In the same email, Denis said the auditor general’s report could be forwarded to the RCMP simply for information purposes. But Denis said that would be inconsistent with both a government policy "and a practice that has developed in Specialized Prosecutions where we are satisfied there are reasonable grounds to believe that an employee’s conduct involves a criminal offence.
"It is my conclusion and recommendation that this [auditor general’s] report should be forwarded to the RCMP with the request for an independent investigation," Denis wrote.
The RCMP recently confirmed it began an investigation that same month.
But the documents also reveal the RCMP had already begun an investigation into Redford’s use of government planes months earlier.
Redford could not be reached for comment.
Redford resigned as premier on March 23, 2014, amid growing controversy over her spending on travel, her use of government airplanes and her leadership style.
She resigned as a member of the legislative assembly for the riding of Calgary-Elbow on Aug. 6, two days after Alberta Justice obtained its legal opinion that four criminal charges against her were possible.
Legal opinion sought
On March 28, a CBC investigation revealed Redford had personally ordered the construction of a private penthouse in the provincial Federal Building near the Alberta Legislature.

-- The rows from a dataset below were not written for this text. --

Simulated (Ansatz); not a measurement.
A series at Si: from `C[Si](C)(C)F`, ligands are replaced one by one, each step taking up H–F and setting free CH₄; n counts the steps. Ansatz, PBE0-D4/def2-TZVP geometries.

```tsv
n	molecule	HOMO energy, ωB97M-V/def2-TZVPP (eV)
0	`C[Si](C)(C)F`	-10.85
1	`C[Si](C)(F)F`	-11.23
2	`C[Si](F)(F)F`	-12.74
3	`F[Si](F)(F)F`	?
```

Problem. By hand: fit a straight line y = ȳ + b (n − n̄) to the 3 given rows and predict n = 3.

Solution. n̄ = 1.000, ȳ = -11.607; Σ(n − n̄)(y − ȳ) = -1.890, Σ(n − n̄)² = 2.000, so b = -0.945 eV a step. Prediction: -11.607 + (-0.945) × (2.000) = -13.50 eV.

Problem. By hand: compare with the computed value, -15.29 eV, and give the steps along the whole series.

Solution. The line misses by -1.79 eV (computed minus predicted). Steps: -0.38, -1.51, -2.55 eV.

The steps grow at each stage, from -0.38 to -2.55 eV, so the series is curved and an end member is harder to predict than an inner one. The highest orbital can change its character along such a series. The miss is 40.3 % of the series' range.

On April 14, a CBC investigation revealed Redford had flown her daughter on 50 government flights, including two long weekends in Jasper where Redford and her entourage stayed at the luxury Jasper Park Lodge.
On April 15, Auditor General Merwan Saher announced he would conduct an audit of Redford’s travel expenses and the government’s Air Transportation Service. But Saher also investigated how Redford came to order the penthouse.
CBC obtained a leaked copy of the auditor general’s report. The internal Alberta Justice documents show Hancock asked for a legal opinion on July 29, 2014, just hours after CBC revealed the findings of the leaked report.
The auditor general released his report to the public on Aug. 7. It confirmed Redford personally ordered the penthouse and that she had derived a personal benefit from taking her daughter on the government flights. It concluded Redford had used government planes for personal and partisan reasons.
The report also revealed Redford’s staff had "block booked" fake passengers on government planes to allow the former premier to fly alone with her entourage rather than with other members of the legislature or government employees. Redford denied any knowledge of the block-booking scheme.
Sheila Brown, executive director of the Specialized Prosecutions Branch, prepared the legal opinion after reviewing the auditor general’s report.
In an Aug. 4, 2014, memo, Brown states: "In relation to the 12 instances of block booking to give the appearance that the government aircraft was full so that other passengers could not ride on the same flight, if proven, the allegations contained in the report could constitute the criminal offences of forgery, uttering a forged document, fraud and breach of trust by a public officer.
"In relation to the 50 occasions where the premier’s daughter rode on the government plane and the four occasions where her daughter’s friend rode on the plane, the allegations if proven could constitute the offence of breach of trust by a public officer.
"In relation to the renovations to the 11th floor of the Federal Building, there is insufficient evidence in the [auditor general’s report] to determine whether or not there is any potential criminal conduct.
"Since no source documentation was supplied [by the auditor general in his report] it is not possible to identify which government employees may be liable for potential criminal conduct other than the former premier herself," Brown’s memo states.
"The [auditor general’s] report states that the auditor general identified a total of 25 employees of the office of the former premier including the former premier herself, during the relevant time. Further information would be required to determine which members of her office may have committed criminal offences."
RCMP investigation recommended
Brown said her opinion could be forwarded to the RCMP for information only, but she noted the RCMP normally does not act on “FYIs,” and that the RCMP usually need a complaint before opening an investigation.
She said this case may be an exception owing to the allegations, the level of public interest, "and the fact that there is a pre-existing RCMP investigation into the former premier’s use of government aircraft."
That "pre-existing RCMP investigation" was in response to a formal complaint filed by the Opposition Wildrose after the April story by CBC revealed Redford had flown her daughter on government flights, including one flight that also ferried her daughter’s nanny from Calgary to Edmonton.
Brown was also asked whether Redford should be reported to the Law Society of Alberta. She recommended against it because the RCMP investigation, already underway, was still in its infancy and any reporting to the law society is normally done when charges are laid.